I got this lip gloss from Winky Lux in my last Birchbox. I didn’t expect to love it as much as I do! I see myself ordering a lot more from Winky Lux in the future [affiliate links].

Oh yeah, and if you want to sign up for Birchbox, here, use my link! (Make sure that when you sign up for goods and services, check with your friends to see if they have a referral code. It blesses everyone!)

A friend sent me a copy of Landwhale and even though I’ve been in a reading slump, I devoured it in two days. It felt really good and got me back into reading just in time to get into Homegoing for our August book club pick!

Other places I could be found on the internet in July:

I was interviewed for Paper Magazine about the new Netflix original, Insatiable. I’m really excited that people are actually talking about this and I was also really excited to be counted among such hard working people in the Fat Activism community!

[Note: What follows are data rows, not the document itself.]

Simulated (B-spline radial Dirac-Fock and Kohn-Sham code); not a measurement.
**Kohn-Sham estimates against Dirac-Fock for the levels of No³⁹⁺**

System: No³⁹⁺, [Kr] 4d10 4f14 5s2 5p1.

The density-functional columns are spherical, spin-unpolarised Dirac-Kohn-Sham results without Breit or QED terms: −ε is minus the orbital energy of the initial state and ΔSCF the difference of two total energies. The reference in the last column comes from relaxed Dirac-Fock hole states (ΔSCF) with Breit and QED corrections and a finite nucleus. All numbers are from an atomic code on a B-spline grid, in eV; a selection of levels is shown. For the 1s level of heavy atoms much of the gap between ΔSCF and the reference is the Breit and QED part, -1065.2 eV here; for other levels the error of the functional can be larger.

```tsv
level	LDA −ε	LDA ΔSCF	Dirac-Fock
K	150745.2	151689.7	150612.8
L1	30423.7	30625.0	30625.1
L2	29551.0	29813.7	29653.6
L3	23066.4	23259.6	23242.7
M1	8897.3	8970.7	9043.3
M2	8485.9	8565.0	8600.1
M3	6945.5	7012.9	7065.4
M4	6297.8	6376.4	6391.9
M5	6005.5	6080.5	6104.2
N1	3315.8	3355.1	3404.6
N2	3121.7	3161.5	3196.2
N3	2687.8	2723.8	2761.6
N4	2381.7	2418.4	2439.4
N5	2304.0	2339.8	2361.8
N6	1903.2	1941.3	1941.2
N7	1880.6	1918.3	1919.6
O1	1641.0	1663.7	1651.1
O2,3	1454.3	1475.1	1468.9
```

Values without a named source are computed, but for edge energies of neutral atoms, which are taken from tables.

My friend J has the best little YouTube channel called Comfy Fat and Ryan and I are featured in their vlog! Go check us out. It was soooooo fun to get to spend time with J and Corissa and I can not WAIT to hang out again. Go follow J on YouTube and Instagram.

Things I’ve Learned in the Past Week

Glennon reminds us not to write from our wounds but from our scars and what I wrote last week definitely came from a wounded place.

It’s frustrating to live my life in the body that I have and continuously bear witness to the dehumanization of my community over and over again and then be expected to behave or articulate civilly. Luckily, none of you asked that of me. I got more “thank yous” than I ever expected, frankly. I wish I could have said what I wanted to thoughtfully and not from a place of pain but, I don’t know, there’s a time and a place for that and there’s a time and a place for mess. And that was some mess. I’m just grateful that you have so much grace for me in my mess place. And I’m okay with it. I’m apologetic but I also don’t regret any of it… I’m holding both those things in the same hand.

Writing about my disappointment in my allies really opened my eyes to the way that I’ve failed as an ally to others. It wasn’t until I was broken and feeling so alone by the pain that affects me, specifically that I realized that I’ve done that to other people. And not just once or twice. I’ve done that over and over and over again when people that I claim to stand for have needed me to speak up and I respond to them with, “you can do it!” Last week I wasn’t asking for encouragement, I was asking for actual, tangible help and I felt deserted.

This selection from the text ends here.